Hoped-For Purchase by Prime Focus Apparently Fell Through
Animation studio Rhythm & Hues, which is widely expected to win an Oscar this year for Life of Pi, is reportedly filing today for Chapter 11 bankruptcy protection. The El Segundo, CA-based company is said to have warned workers that their paychecks will be delayed "indefinitely."
Unlike Digital Domain, Rhythm & Hues is not a public company, meaning its financial situation under bankruptcy will not be as much of an open book as that of Digital Domain, which entered Chapter 11 last year.
StudioDaily profiled VFX supervisor Bill Westenhofer's work on Life of Pi earlier this month.
The news was jarring to the VFX industry, but not unexpected. R&H was already thought to be financially strapped — partly because Universal pulled some work on Snow White and the Huntsman from the company — with three Hollywood studios reportedly ponying up some $20 million to keep the studio up and running as it negotiated a sale to Prime Focus in Mumbai.
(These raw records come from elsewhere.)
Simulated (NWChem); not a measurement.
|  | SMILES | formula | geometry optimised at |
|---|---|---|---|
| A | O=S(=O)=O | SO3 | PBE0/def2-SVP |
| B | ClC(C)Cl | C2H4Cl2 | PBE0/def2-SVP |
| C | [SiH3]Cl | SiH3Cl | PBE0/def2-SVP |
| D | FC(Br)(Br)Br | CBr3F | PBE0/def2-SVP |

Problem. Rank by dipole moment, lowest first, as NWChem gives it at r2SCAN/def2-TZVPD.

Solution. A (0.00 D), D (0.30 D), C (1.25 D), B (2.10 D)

WIth the Prime Focus deal apparently falling through, it's not immediately clear what happens to the VFX projects the company was currently working on — Seventh Son, 300: Battle of Artemisia (both Warner Bros.), Percy Jackson and the Sea of Monsters (Fox), R.I.P.D. (Universal), and The Hunger Games: Catching Fire (Lionsgate) are numbered among them, according to various reports.
If bankruptcy proceedings result in Rhythm & Hues ceasing to exist as a VFX entity, expect even more renewed calls for VFX workers to unionize, perhaps internationally, in order to gain negotiating leverage against Hollywood studios in their notoriously low-margin business, not to mention the role of tax subsidies in studiuo decision-making. VFX Soldier has a good summary of the issues in play, written before the R&H bankruptcy news broke.